I don’t know what I was expecting, but within two minutes of entering the koala habitat, we spotted one. I guess I wanted it to take more time. Because if it took more effort, it meant something had really been accomplished. Nonetheless, as an American tourist in Australia it thrilled me to no end to see the gray, furry, quintessentially Australian animals lounging in the trees. And I do mean lounging. About the only movement we saw out of them was when one stretched his legs as he straddled a branch (which, by the way, was super cute!). Others curled up in little balls in the crooks of the trees. The only sign of life was the up and down movement of their round tummies as they breathed. If only life could be so simple…

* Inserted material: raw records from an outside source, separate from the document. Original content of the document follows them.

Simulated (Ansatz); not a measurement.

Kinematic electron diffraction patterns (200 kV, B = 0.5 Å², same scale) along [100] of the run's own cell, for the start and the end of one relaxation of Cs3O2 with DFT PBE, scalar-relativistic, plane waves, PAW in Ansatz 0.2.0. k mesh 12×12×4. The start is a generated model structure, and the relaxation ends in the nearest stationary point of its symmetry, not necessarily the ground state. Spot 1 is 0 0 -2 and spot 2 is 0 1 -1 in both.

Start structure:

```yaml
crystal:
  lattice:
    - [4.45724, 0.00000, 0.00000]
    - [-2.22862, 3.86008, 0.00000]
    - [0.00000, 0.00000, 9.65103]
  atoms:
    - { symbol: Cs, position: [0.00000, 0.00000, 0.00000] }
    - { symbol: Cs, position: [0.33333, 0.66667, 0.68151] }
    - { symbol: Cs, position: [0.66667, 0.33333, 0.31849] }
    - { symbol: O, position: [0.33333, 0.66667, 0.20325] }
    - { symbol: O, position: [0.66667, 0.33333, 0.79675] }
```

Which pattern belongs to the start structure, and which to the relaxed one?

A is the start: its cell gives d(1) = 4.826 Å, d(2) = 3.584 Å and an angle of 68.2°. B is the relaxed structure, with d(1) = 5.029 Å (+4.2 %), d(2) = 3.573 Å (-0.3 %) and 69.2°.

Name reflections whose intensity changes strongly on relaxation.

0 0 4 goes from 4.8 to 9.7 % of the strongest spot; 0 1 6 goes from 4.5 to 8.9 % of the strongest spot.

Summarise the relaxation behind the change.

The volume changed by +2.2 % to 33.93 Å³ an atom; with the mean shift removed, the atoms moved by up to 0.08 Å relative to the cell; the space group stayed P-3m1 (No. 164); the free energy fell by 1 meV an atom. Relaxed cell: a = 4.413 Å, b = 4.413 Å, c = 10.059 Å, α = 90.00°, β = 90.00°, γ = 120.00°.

As we wandered the “civilized” part of the park, we spotted gray-faced kangaroos laying in the shade and some birds, including the pre-historic looking Purple Swamphen, by the large lagoon. After a short time, we were ready to seek out what we had really come to see, the rare Red-tailed Black Cockatoos.
A sign pointed us to the 17.5 km Cockatoo Trail, so that’s where we headed. Obviously we weren’t going to walk the entire trail, especially because the temperature was in the high 30’s Celsius (near 100º F), but we thought we’d give part of it a go. A ways down the “uncivilized” dusty dirt road, however, we turned around. The wildlife, including the unseen snakes and the very much seen enormous spider, started to freak me out and it was hard to concentrate on the bird watching. I wasn’t too upset about our failed excursion, though, because I knew it was a long shot that we’d actually catch a glimpse of the elusive birds. I was ready for a beer anyway. We left the Cockatoo Trail without hearing even the slightest peep of a bird.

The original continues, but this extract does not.